Thursday, 22 March 2012

What advertising can learn from a teapot

Bauhaus is an artistic movement from 1920's Germany.
It combined art and function- redesigning everything it could.
The most famous examples of this are Bauhaus buildings: big windows, new materials and open plan designs- this was the beginning of modern architecture.
But the Bauhaus movement also effected more everyday items.
Like teapots.
The designers didn't look at what teapots already existed and how they could adapt them.
They started again- designing every aspect from scratch.
They made the design cleaner, more practical and possible to mass produce.
Why did a teapot need to be that shape?
Why does it need to be made out of china?
The result looked nothing like a normal teapot.
It was seen as revolutionary and modern at the time, chances are you have something similar in your cupboard today- so it was successful.
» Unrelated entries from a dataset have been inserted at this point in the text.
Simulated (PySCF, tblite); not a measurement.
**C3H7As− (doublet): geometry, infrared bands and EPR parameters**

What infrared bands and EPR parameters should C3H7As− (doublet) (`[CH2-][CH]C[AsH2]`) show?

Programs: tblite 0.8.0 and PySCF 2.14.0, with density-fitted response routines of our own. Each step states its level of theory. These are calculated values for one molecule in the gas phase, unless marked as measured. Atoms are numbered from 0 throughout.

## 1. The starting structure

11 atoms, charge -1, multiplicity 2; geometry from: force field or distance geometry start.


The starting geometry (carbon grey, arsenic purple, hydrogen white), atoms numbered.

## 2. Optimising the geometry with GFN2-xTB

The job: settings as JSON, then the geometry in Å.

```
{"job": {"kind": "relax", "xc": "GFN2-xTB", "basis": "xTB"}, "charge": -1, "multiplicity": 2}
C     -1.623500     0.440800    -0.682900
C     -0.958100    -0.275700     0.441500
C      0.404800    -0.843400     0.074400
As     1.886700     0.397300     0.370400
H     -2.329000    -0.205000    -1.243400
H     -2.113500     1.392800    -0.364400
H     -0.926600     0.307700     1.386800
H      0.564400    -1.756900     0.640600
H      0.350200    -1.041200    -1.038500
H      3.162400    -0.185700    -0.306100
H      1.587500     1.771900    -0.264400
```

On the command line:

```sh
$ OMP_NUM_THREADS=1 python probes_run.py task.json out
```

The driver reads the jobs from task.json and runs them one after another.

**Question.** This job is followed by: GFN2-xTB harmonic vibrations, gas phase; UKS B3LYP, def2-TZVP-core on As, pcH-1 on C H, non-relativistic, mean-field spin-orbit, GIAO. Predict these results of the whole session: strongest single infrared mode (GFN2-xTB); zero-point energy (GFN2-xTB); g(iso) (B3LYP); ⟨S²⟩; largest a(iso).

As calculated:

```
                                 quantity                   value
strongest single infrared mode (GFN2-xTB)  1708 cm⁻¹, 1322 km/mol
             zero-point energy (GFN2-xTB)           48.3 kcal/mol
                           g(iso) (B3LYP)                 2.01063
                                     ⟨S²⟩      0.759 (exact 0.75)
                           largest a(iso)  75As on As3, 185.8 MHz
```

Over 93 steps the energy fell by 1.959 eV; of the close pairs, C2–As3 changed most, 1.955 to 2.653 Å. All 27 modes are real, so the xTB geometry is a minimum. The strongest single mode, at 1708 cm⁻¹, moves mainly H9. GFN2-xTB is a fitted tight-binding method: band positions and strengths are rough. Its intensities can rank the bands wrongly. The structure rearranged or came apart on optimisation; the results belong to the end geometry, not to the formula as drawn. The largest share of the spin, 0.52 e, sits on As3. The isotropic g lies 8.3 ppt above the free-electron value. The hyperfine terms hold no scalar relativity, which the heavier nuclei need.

It is this style thinking that Steve Jobs used.
He didn't seek to reproduce a mobile phone and improve upon it. He saw it as something completely different.
He thought about what it was capable of.
Does there need to be a key pad? Is aluminium better than plastic?
He started from scratch, looking at every part critically.
It is this thinking that creates a great advert.
Analyse the competition, use the same tools as they do, improve on their strategy and you may will probably come up with an OK advert. It might even be good.
But to be great, you have to forget about everything else, you have to empty your mind of all norms.
Don't improve something, but design something fresh.

Monday, 12 March 2012

How research should be used.

Advertising is a delicate business.
It's creative.
But the creativity is for business.
And so a balance must be found:
You need a good idea, but it needs to be the right kind of good idea.
It needs a focus.
Advertising needs to accomplish something.
Leave even the greatest creatives alone with a pen and paper, and they won't create the greatest advertising.
They need guiding: pointing in the right direction.
That's where research comes in:
Research tells you what the advert needs to do.
Finds the problem with a brand.
But research won't solve the problem.
That's what creativity is for.

Of course research is more appealing: you can measure it.
That's where it can stifle.
Especially in the digital age.
The prospect of a shiny website pulling big numbers can be tempting over a new idea which may or may not work.
But just because something is popular, it does not mean it is doing what you want it to.
Fill a website with women in bikini's and you might get a lot of hits, but you haven't accomplished anything.
Numbers will never tell the full story.

It is unlikely that anybody will sum up the situation better than advertising's hero Ogilvy: too many people 'use it as a drunkard uses a lamp post for support, rather than for illumination.'

Thursday, 8 March 2012

Is advertising simply a superficial exercise in making people buy something they don’t actually need?

Everybody knows Listerine.
A few people know it was used as floor cleaner and a cure for gonorrhoea before it hit it off big as mouth wash.
Listerine offered a cure for halitosis.
Nobody had heard of halitosis.
But suddenly everybody had it.
They wanted a cure and Listerine offered it.
So surely Listerine created an artificial need?
Of course not.
Listerine did not invent bad breath- they named it.
Bad breath has always been about.
They found a solution.

This is what most advertising does:
identify a problem and solve it.
Of course, there is some advertising which creates a superficial need.
There is advertising which simply panders to an existing need.
And there is advertising which informs.
But the best advertising spots a problem, and solves it.